Republicans and Democrats have always gone
to amazing lengths to block and derail each other’s policies. There is nothing
new here. This is how this country has operated since the foundation the
Republic. To keep reminding each other of the times when Nancy Pelosi did this
and Mitch McConnell did that is to distract ourselves from the real issues, and
dangers, at hand.
The issue of Russia’s dabbling in the
elections is real. The overall impact of it might be exaggerated by some and
the whole affair might indeed backfire against Putin, but these considerations
do not make the phenomenon itself less real. There is a pattern here that we
cannot ignore: contacts between Trump advisers and Russian officials which the
Trump Campaign and now the Trump Administration have insistently tried to deny
until the mainstream media broke the story wide open, and the fact that Russia
is doing the same thing in France and Germany as well in a more overt manner.
It’s this latter point should particularly alarm us, as it shows that Russia’s
leaders are actively waging war against democracy and the liberal democratic
order on a global scale.
Moreover, the growing concerns over
Trump’s business interests and temperament are quite legitimate. He is the
first entrepreneur ever to be elected into office, and he brings with him a set
of unique challenges that the system has never faced. The president has been
clearly unwilling to disassociate himself from his business interests, the
result: taxpayers now have to pay Mr. Trump’s businesses millions of dollars in
order to protect the President and his family. There is no precedent for that
on this scale, and scale does matter when the discrepancy is so big. More
importantly, and as officials and businessmen from other countries begin to
invest in Mr. Trump’s businesses, as they have already begun doing, concerns
over the possibility of quid-pro-quo arrangements down the road should not be
underestimated. After all, these foreign officials and businessmen have
embarked on this course exactly in hope and anticipation of such arrangements.
The appearance of impropriety here is by itself quite damaging to America’s
image and interests. The fact that Mr. Trump himself doesn’t seem to be
bothered by any of this is troubling.
Indeed, it’s Mr. Trump’s temperament that
is the most problematic thing of all. Keeping track of his lies, his wild
accusations and his silly and petulant rants against celebrities have a deleterious
effect on public trust and on America’s standing in the world.

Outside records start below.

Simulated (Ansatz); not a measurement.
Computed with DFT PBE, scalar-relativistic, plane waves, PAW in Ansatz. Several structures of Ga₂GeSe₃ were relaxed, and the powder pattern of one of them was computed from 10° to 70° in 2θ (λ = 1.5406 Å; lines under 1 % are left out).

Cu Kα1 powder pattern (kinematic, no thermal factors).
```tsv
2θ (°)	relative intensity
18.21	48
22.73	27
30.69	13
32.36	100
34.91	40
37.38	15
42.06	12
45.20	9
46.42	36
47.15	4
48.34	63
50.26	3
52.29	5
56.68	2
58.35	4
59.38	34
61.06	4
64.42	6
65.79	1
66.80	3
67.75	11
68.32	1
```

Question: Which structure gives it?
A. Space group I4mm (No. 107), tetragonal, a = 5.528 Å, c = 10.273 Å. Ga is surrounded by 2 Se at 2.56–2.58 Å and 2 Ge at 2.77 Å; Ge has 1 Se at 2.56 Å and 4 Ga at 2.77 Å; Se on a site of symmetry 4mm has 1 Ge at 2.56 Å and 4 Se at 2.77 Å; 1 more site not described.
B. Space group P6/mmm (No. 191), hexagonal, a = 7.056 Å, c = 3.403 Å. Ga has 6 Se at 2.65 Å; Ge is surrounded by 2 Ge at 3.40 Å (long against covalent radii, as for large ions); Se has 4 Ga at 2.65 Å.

We now have an American President who,
while in office, is claiming that the elections are rigged, that America is not
innocent when it comes to dealing with political opponents and that an American
president actually can spy on his opponents, a president who, by his own
actions, shows that it’s OK for political leaders to use their public position
to enrich themselves and their families.
The world is watching, and corrupt elite
and autocratic leaders all over the world can now point to President Trump is
doing to support their claim that democracy is a sham.
Those who are ignoring this or are making
light of it, be they members of Congress, policy circles or the media, and who
want us to do the same, are allowing their partisan belonging to cloud their
judgment. Trump should be opposed not because he is a Republican, but because
he is Trump – a banal, narcissistic man-child who believes that his own wants,
needs and desires are inherently compatible with national interests and should,
therefore, never be questioned. The fact that he managed to get away with
behaving like an entitled brat for so long has made him impervious to any
advice that conflicts with his opinions, and unwilling to admit wrong or to
being corrected. Trump needs to be opposed because the future of American
democracy is what’s at stake.
No one is calling for a coup d’état here or
for denying the results of the elections. The checks and balances already in
place are more than off to do the job of saving this country from the danger
posed by this man and some of his advisers. But first we need to agree to take
off the ideological visors through which we keep examining everything, and see
the man for what he truly is, and the dangers and stakes for what they truly
are: it’s the future of the entire country that’s at stake here, and that of
democracy itself, not that of a particular political party.